As floods cause havoc in the Shannon region, Fionnán Sheahan meets with some of those most affected in Gort, Co. Galway.
She still gets emotional when she sees flooding. Kathleen O'Donnell's eyes well up in her bar, Johnny Walsh's, in The Square in Gort, Co Galway.
You can replace anything, but the trauma of it, you don't ever get over
The family home they lived in back in 2009 in Beagh outside the town is gone now. It had to be demolished after a fateful night when the water rose up to the top of the doors. The O'Donnells were evacuated by helicopter as the house couldn't even be reached by boat.
Her husband, Hughie O'Donnell was up to his neck in the flood. An award-winning photograph by Mark Condren of the Irish Independent captured the moment, yet some people don't believe the depth of the water. "There was every sort of a story bar the truth," Hughie says now.
They live over the bar now and there's no flooding there.
"I remember I sat in the helicopter that night and the two children in front of me and I had to hold it together. It wasn't easy," Kathleen says.
Their sons now have homes in the area where their house once stood, but they're on higher ground, so out of danger. Kathleen feels for the people now being flooded.
"I don't like to see anyone going through it when I look up at that TV. I went to mass the other day and I lit three candles for those people."
Divine intervention is also sought at Kiltartan Church, just outside Gort. The water is lapping up to the door after heavy rain and water coming from Slieve Aughty.
Inside, the pews have all been stacked up. The floor is made of swimming pool tiles as they've been hit before. Fr Tommy Marrinan says the pews can be put back in minutes for a mass, but structural damage is the worry.
"What happens is it comes up through the ground. I've a feeling in my heart it won't come in this time. There's a will there to bring it back every time."
Fr Marrinan and sacristan, Nora McLoughlin, reminisce about the heights of past floods.
"The most worrying thing is not the church. It's the people in the area. People are worried they'll be flooded during the night. This is happening too often. This problem should be part of a programme for government," the priest says.
There's something mythological about a turlough - a mysterious disappearing lake, found only in this country, mostly west of the Shannon.
Ironically, the name comes from the Irish "tuar", meaning dry, and "lach", meaning place. The "lach" is often mistaken for the word "loch" for lake. It means a lake that could appear anywhere. The turlough across from Vincent Hartigan's house in Fiddane has 'appeared' for four of the past seven years, blocking the road into his house for months on end.
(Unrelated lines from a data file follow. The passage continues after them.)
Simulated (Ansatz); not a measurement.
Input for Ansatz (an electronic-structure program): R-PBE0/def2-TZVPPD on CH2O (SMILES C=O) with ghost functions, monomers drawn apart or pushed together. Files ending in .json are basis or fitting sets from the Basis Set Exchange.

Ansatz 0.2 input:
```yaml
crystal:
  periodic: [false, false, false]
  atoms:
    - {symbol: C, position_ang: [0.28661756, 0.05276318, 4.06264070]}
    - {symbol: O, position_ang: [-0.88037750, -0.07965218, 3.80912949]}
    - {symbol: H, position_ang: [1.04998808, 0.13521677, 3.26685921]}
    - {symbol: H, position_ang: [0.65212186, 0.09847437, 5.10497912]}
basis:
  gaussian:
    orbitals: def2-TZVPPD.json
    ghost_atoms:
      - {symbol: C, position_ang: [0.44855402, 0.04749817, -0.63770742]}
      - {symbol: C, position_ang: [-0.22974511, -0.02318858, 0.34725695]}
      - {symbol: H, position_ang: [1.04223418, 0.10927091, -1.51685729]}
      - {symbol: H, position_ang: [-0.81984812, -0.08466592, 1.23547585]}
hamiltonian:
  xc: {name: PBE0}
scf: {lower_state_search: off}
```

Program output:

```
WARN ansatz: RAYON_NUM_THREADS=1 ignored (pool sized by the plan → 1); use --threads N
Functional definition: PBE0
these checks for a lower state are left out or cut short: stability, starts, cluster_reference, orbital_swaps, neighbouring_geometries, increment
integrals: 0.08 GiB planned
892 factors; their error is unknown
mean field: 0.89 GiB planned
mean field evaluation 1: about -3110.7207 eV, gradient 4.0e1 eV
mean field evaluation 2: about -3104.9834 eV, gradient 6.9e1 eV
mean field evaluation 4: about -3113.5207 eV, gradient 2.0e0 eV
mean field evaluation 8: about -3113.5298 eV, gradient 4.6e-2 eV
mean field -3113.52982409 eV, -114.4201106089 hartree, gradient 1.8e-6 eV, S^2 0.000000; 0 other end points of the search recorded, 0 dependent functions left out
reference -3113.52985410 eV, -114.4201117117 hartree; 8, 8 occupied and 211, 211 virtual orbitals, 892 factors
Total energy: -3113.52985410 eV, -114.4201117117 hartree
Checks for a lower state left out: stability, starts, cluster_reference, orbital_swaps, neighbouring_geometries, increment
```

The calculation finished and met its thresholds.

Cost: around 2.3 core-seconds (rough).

There was one time here, I didn't hear a car for a whole three months
The water has been higher than it is now, but Vincent can only access his house by canoe or else by traipsing across a neighbour's muddy fields. Locals are good and check in on him too, but there's no knowing when the road - one of 20 rural roads around Gort cut off - will be back in action. There's always talk and meetings about flood relief plans, but the misery just goes on.
It's hard to know what to do
The road into Joe Rock's farm is completely submerged, only visible now by posts marking its route. He gets to his cattle cross-country through his neighbour's yard and an elevated lane.
But the flood has put 140 of his 150 acres under water. It looks picturesque passing by on the M18 Galway to Limerick motorway across from Gort, but this is not nearby Coole Lough, it's a functioning farm.
Before the floods cut him off completely, he sold off most of his cows this week, months before they would normally be going to market, so at a reduced price. The cows in calf were being moved outdoors to the remaining high ground. Joe's father, Martin, says you can see the water coming up gradually and time is limited.
After three generations of his family farming here, Joe is not sure of his next step: "It's hard to know what to do."